Chapter 1: Physics Simulation with Gazebo
Learning Objectives
- Understand why simulation is essential for robotics development
- Install and configure Gazebo Fortress
- Create robot models using URDF and SDF
- Spawn and control robots in simulated environments
- Add physics properties and constraints
1.1 Why Simulation?
The Reality of Robot Development
Problem: Physical robots are:
- Expensive: $50,000 - $1,000,000+ for humanoids
- Dangerous: A malfunctioning humanoid can cause serious injury
- Slow: Each test requires setup, deployment, and reset
- Limited: Can't test extreme scenarios (falling, collisions
)
Solution: Validate algorithms in simulation first, then deploy to hardware.
Simulation Benefits
| Aspect | Simulation | Physical Robot |
|---|---|---|
| Cost | Free | $$$$ |
| Safety | Perfectly safe | Can damage robot/environment |
| Iteration Speed | Seconds | Minutes to hours |
| Parallelization | Run 1000 instances | Limited by hardware |
| Scenarios | Any imaginable | Limited by lab |
| Debugging | Full state access | Limited sensors |
The Sim-to-Real Gap
Simulation is not perfect:
- Physics: Simplified contact models
- Sensors: Noise models are approximations
- Actuators: Ideal vs. real motor dynamics
Solution: Domain randomization and careful calibration minimize the gap.
1.2 Gazebo Architecture
Gazebo Classic vs. Gazebo (Ignition/Fortress)

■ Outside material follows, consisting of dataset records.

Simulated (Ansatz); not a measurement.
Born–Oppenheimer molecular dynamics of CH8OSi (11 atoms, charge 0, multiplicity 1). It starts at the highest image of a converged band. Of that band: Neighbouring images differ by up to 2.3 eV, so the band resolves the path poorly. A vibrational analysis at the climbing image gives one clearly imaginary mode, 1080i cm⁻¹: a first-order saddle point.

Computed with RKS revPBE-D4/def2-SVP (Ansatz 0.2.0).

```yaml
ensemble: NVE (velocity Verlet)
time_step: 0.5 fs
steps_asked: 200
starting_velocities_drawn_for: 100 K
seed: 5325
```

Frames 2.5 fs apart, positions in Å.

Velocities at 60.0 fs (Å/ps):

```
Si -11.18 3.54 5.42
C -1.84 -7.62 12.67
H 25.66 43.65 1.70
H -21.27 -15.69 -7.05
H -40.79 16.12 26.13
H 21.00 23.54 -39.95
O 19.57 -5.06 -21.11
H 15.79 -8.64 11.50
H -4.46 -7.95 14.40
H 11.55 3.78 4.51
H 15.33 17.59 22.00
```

We use Gazebo Fortress (also called Ignition Gazebo):
- Modern architecture
- Better performance
- Improved rendering (Ogre 2)
- Plugins for ROS 2 integration
Installation
# Install Gazebo Fortress
sudo apt-get update
sudo apt-get install ros-humble-ros-gz
# Verify installation
gz sim --version
Architecture
┌──────────────┐
│ Gazebo GUI │ ← Visualization
└──────┬───────┘
│
┌──────▼───────┐
│ Gazebo Server│ ← Physics engine
│ (gz sim) │
└──────┬───────┘
│
┌───▼───┐
│ PhysX │ ← Contact dynamics
└───────┘
1.3 Creating World Files
SDF (Simulation Description Format)
Gazebo uses SDF to describe worlds and models.
worlds/empty.sdf
<?xml version="1.0" ?>
<sdf version="1.8">
<world name="empty_world">
<!-- Physics engine settings -->
<physics name="1ms" type="dart">
<max_step_size>0.001</max_step_size>
<real_time_factor>1.0</real_time_factor>
</physics>
<!-- Lighting -->
<light type="directional" name="sun">
<cast_shadows>true</cast_shadows>
<pose>0 0 10 0 0 0</pose>
<diffuse>0.8 0.8 0.8 1</diffuse>
<specular>0.2 0.2 0.2 1</specular>
<attenuation>
<range>1000</range>
</attenuation>
<direction>-0.5 0.1 -0.9</direction>
</light>
<!-- Ground plane -->
<model name="ground_plane">
<static>true</static>
<link name="link">
<collision name="collision">
<geometry>
<plane>
<normal>0 0 1</normal>
<size>100 100</size>
</plane>
</geometry>
</collision>
<visual name="visual">
<geometry>
<plane>
<normal>0 0 1</normal>
<size>100 100</size>
</plane>
</geometry>
<material>
<ambient>0.8 0.8 0.8 1</ambient>
<diffuse>0.8 0.8 0.8 1</diffuse>
</material>
</visual>
</link>
</model>
</world>
</sdf>
Launching a World
gz sim worlds/empty.sdf
1.4 URDF to SDF Conversion
Why Two Formats?
- URDF: ROS-specific, simpler, good for robot description
- SDF: Gazebo-specific, more features, good for world description
Gazebo can import URDF but converts it to SDF internally.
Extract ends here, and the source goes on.